I am writing a concurrent Tcl server using threads. I have 
thread enabled Tcl core and thread extension 2.4. I am 
doing:

1. Open a socket and create a thread .

2. transfer socket to the created thread.

3. Send "puts sockid abc; flush sockid" script to the 
created thread. It crashes. 

I do not know why? Could you please look into the 
problem and write me back.

Here is my code

% socket localhost 35000

sock460

% pwd

% load thread.dll

% ::thread::create

1304

% ::thread::transfer 1304 sock460

% ::thread::send  1304  "puts sock460 line; flush 
sock460"

Thanks

yasar
User Comments: andreas_kupries added on 2003-07-19 03:21:46:
Logged In: YES 
user_id=75003

Daniel, did you test the changes ?

hobbs added on 2003-07-19 03:21:10:
Logged In: YES 
user_id=72656

moved to pending since we haven't heard - assuming 
functional on Mac.

andreas_kupries added on 2003-04-23 06:24:32:
Logged In: YES 
user_id=75003

Reassigning to Daniel for test of Mac changes.
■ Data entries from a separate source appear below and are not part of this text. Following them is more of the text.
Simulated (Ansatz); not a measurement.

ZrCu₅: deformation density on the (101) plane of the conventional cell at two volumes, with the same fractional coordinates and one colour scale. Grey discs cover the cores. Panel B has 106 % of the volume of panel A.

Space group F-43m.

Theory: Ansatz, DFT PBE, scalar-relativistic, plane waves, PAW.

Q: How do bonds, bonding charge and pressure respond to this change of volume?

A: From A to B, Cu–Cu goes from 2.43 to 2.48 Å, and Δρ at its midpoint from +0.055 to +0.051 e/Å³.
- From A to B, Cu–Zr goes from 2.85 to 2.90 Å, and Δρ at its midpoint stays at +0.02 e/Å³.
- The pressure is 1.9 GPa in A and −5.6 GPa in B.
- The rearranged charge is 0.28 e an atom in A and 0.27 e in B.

andreas_kupries added on 2003-04-23 02:48:43:
Logged In: YES 
user_id=75003

See also [ 718045 ] Closing transferred channel crashes app.

davygrvy added on 2002-11-11 03:42:21:

File Added - 35071: patch.txt

Logged In: YES 
user_id=7549

Andreas:
>The true fix however is to extend the channel driver with an
>init-function which can be used by channels during
>registration in an interp to ensure that their driver is initialized
>in the thread of said interp.

Yes, exactly.  Does this issue exist in the other channel 
types, too?  Should we generalize another another entry in 
the Tcl_ChannelType struct just for this purpose?

See uploaded patch file for my idea in code.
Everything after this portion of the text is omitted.